Solemnity of Corpus Christi (23 June,’19)

The Feast of Corpus Christi celebrates the wonderful and mysterious event of Jesus giving us His Body and Blood for our food and drink.  In many parts of the Church we celebrate the Adoration of Jesus at Exposition of this most Holy Sacrament and in public Processions.  Let us remind ourselves of these two aspects of this celebration and reflect on them.

We know that this event took place first at the Last Supper  and takes place at the Consecration of each  Mass and that we receive Christ´s Body and Blood in Holy Communion.

Even before the Last Supper Jesus spoke about himself as “ the living bread which has come down from Heaven. Anyone who eats this bread will live forever; and the bread that I shall give is my flesh, for the life of the world, (Jn. 6: 51-58)”. This passage from the Gospel of John is the gospel for today’s Mass and contains other promises of Jesus worth reflecting on.

Anyone who eats my flesh and drinks my blood has eternal life and I shall raise them up on the last day.

Anyone who eats my flesh and drinks my blood  lives in me and I live in them.

Whoever eats me will draw life from me.

Anyone who eats this bread will live forever.

What did Jesus mean to give us at the last supper when he said “This is my body?”

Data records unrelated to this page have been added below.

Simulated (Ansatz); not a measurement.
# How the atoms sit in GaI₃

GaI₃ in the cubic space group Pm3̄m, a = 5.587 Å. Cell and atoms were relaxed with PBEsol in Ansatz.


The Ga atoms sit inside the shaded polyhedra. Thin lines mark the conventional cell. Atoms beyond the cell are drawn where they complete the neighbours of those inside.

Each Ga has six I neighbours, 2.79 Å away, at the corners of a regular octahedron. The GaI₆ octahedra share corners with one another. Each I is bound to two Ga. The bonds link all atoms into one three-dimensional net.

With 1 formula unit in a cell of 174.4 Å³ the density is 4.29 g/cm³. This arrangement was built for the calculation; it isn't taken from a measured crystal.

In biblical terminology and therefore in that used by Jesus and Paul, “body” indicates the whole human being in so far as one lives one’s life in a body. In his gospel, John uses the word “flesh” instead of “body”, but this word in the sixth chapter  means the same as in the first chapter where John says “the Word became flesh ,” that is, human. The word “body” indicates, therefore, the whole of life. Jesus left us the gift of his whole life, from the first moment of the incarnation to the very end, including all that had made up his life: silence, sweat, hardship, prayer, struggle, joy, humiliation.

Jesus then said “This is my blood.” What else does he give us with his blood if he has already given us  his whole life with his body?  He also gives his death, its most precious part.

Again , as we know, in biblical terms  blood does not indicate a part of the body but it indicates a happening – death. The Eucharist is the mystery of the Body and Blood of the Lord, that is of the life and death of the Lord.

When we offer ourselves with Jesus at Mass, we offer our “body” all that constitutes our physical life : time, energy, health, ability, sentiments; and by “blood” we offer our death, not necessarily our final death, but all right now that anticipates our death: humiliations, failures, sickness that cripples us, limits due to age or health, everything that “mortifies” us. Then, after Mass we must make the effort to give our “bodies”, in a word, our lives, to others, that is, our time, energy and attention.

A further reflection on the Eucharist is the presence of the whole Trinity in the Eucharist. In theological terms, by virtue of the interpenetration (perichoresis) of the three persons of the Trinity, the other two persons are present. A great mystic, St. Veronica Giuliani wrote; ”It seemed that in the most Holy Sacrament, as on a throne, I saw the one and triune God: the Father in his omnipotence, the Son in his wisdom, the Holy Spirit in his love. Every time we receive Holy Communion, our souls and hearts become the temple of the Most Holy Trinity. And when God comes to us, the whole of paradise comes. On seeing God enclosed in the Host, I was transported with joy for the whole day. If I had to give my life to confirm this truth, I would do so a thousand times.”

In the Eucharist, we enter into a  mysterious communion, real and deep, with the whole Trinity: with the Father through Christ, in the Holy Spirit.

In A. Rublev´s well-known icon of the Trinity, in which the Father, Son and Holy Spirit, symbolised by the three angels that appeared to Abraham  under the oak of Mamre, form a sort of mystic circle round the altar and they seem to say to us: May you all be one, as we are one!”

A second aspect to reflect on is the Adoration of the Most Holy Sacrament. This can be expressed in personal prayer before the Blessed Sacrament, hours of adoration, expositions that can be either short or long. Pope John Paul wrote in a letter of Holy Thursday 1980:”Jesus awaits us in the Sacrament of Love. Let us find time to meet Him in faith-filled adoration and contemplation.”

Today, in many cities and towns, where we join in the  public processions of the Blessed Sacrament to profess our faith in the real presence  of Christ and to remind ourselves that we are pilgrims on our journey through life and that God is with us and within us at every moment of our lives.

  O Sacrament most Holy,

                                    O Sacrament Divine,

                                    All praise and all thanksgiving,

                                    Be every moment Thine.